Emirates’ move comes after the US trio issued a 55-page report accusing the three Gulf airlines of collectively receiving $42.3 billion in subsidies.
Dubai — In a long-awaited formal response to allegations of subsidy and unfair competition leveled by the big three US legacy carriers, Emirates airline on Tuesday rejected the trio’s claims, saying their charges are patently false, riddled with inaccuracies, conjecture, and legal misinterpretations.
“US legacy carriers got the facts wrong, got the law wrong, and set their sights on an outcome that will be wrong for American consumers, communities and the national economy,” the Dubai-based carrier said its fact-based response to allegations leveled by Delta, United and American Airlines.

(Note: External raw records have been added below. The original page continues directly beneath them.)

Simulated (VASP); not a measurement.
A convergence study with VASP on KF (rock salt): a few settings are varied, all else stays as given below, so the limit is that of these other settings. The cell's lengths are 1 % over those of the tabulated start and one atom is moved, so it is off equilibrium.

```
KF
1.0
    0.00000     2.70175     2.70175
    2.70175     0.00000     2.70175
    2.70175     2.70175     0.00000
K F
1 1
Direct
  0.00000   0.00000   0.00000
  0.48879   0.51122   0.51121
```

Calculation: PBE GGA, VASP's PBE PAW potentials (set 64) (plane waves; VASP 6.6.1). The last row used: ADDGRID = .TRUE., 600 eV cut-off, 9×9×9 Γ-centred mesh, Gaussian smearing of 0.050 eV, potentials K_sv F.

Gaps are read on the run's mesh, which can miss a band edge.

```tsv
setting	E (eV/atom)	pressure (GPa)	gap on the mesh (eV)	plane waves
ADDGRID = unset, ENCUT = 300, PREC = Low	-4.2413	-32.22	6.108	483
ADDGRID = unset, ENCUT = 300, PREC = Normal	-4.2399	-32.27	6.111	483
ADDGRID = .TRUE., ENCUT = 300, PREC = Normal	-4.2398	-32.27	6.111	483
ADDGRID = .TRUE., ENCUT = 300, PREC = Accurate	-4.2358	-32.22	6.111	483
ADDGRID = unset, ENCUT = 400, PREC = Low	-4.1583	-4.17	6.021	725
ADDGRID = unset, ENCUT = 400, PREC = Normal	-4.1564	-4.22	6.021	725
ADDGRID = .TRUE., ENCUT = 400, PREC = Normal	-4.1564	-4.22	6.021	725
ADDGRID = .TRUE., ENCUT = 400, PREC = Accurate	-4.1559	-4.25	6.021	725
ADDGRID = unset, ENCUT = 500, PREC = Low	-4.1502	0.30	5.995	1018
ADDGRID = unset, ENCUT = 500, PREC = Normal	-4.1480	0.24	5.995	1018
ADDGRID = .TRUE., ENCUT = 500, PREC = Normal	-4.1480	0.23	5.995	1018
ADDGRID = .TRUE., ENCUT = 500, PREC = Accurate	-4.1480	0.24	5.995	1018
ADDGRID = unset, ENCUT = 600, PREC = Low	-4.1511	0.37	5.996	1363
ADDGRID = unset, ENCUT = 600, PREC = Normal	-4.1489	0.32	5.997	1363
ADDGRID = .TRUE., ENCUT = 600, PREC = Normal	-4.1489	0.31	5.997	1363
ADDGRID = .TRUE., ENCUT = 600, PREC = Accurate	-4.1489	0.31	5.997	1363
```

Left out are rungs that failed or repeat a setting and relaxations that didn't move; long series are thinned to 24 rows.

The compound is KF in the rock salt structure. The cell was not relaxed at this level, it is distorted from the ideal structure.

The full 388-page document was released to the media and public, following meetings on Monday where an Emirates delegation briefed officials from the US Departments of State, Transportation, and Commerce on the airline’s response.
Emirates’ move comes after the US trio issued a 55-page report accusing the three Gulf airlines of collectively receiving $42.3 billion in subsidies. The airlines called on the US government to curb their rivals’ growth through changes to bilateral so-called Open Skies agreements that liberalised air travel.
According to the report released on Tuesday, the US legacy carriers launched an aggressive lobbying campaign in January, in a protectionist bid to restrict consumer choice, and restrict the growth of international flights to the USA operated by Emirates and other Gulf airlines.
Sir Tim Clark, President of Emirates airline, argued that methods employed by the US legacy carriers to discredit Emirates have been “surprising and frankly, repugnant.”
“We do not underestimate their lobbying prowess, but facts are facts. Unlike the Big 3’s white paper, which is riddled with inaccuracies, conjecture, and legal misinterpretations, Emirates’ response is comprehensive and based on hard facts. We clearly show why the Big 3 have no grounds to ask the US government to unilaterally freeze Emirates’ operations to the USA or pursue other action under the Open Skies agreement. It is because we are absolutely not subsidised, and our operations do not harm these legacy carriers, but instead benefit consumers, communities and America’s national economy.”
In its response, Emirates systematically disproves each of the Big 3’s allegations that it has received over $6 billion in subsidies, including fuel hedging subsidies; purchasing goods and services from related third parties at below-market terms; disproportionately benefiting from airport infrastructure and user fee at Dubai International airport; and having an artificial cost advantage through the structure of the UAE’s labour law.
“The subsidy allegations put forward by the Big 3 are patently false. We have been profitable for 27 years straight, and unlike our accusers, we have never depended on government bail-outs or protection from competition. In fact, we were told right from the start by the government of Dubai that Emirates has to deliver profits and stand on its own feet.
“We had to then, and we still have to now. Dubai has no oil reserves to speak of, and therefore it embarked on a well-documented strategy to diversify its economy with air transport as a key enabler. That directive is what led us to pioneer a successful business model as an efficient long-haul connector that offers customers a best-in-class experience,” said Sir Tim.
“Our global expansion is funded from our own cash flow, and debt raised in the open market through banks and financial institutions. Our success is due to superior commercial performance. To date we have paid our shareholder, the Dubai government, more than $3 billion in dividends. We are financially transparent, and have published fully audited accounts for over 20 years,” said Sir Tim.
Sir Tim said: “It is ironic that the Big 3 are trying to argue their case based on WTO rules, when the USA, at the behest of these same legacy carriers, has always opposed efforts to bring air transport into GATS. Part of that reason would be because the US carriers themselves would be a prime target for restrictions, and would for the first time have to compete with foreign carriers in their protected US domestic market. Even if WTO rules applied — which they don’t — the legacy carriers would have to show that Emirates was subsidised and that competitive injury resulted, and they have failed to do this.”
He pointed out that by asking the US government to take unilateral action, the Big 3 are asking the US to breach its own negotiated international obligations. “This would put in jeopardy America’s Open Skies relationships with 113 other countries, and all the significant public and competition benefits that the Open Skies program has generated.”
“The Big 3’s white paper is littered with self-serving rhetoric about ‘fair trade’, ‘level playing field’, and ‘saving jobs’, but their mess of legal distortions and factual errors falls apart at the slightest scrutiny. The allegations about Emirates receiving subsidies or competing unfairly are false. The Big 3 are far from being ‘harmed’ financially by Emirates’ operations, and they are not even operating in the same markets that we are,” said Sir Tim.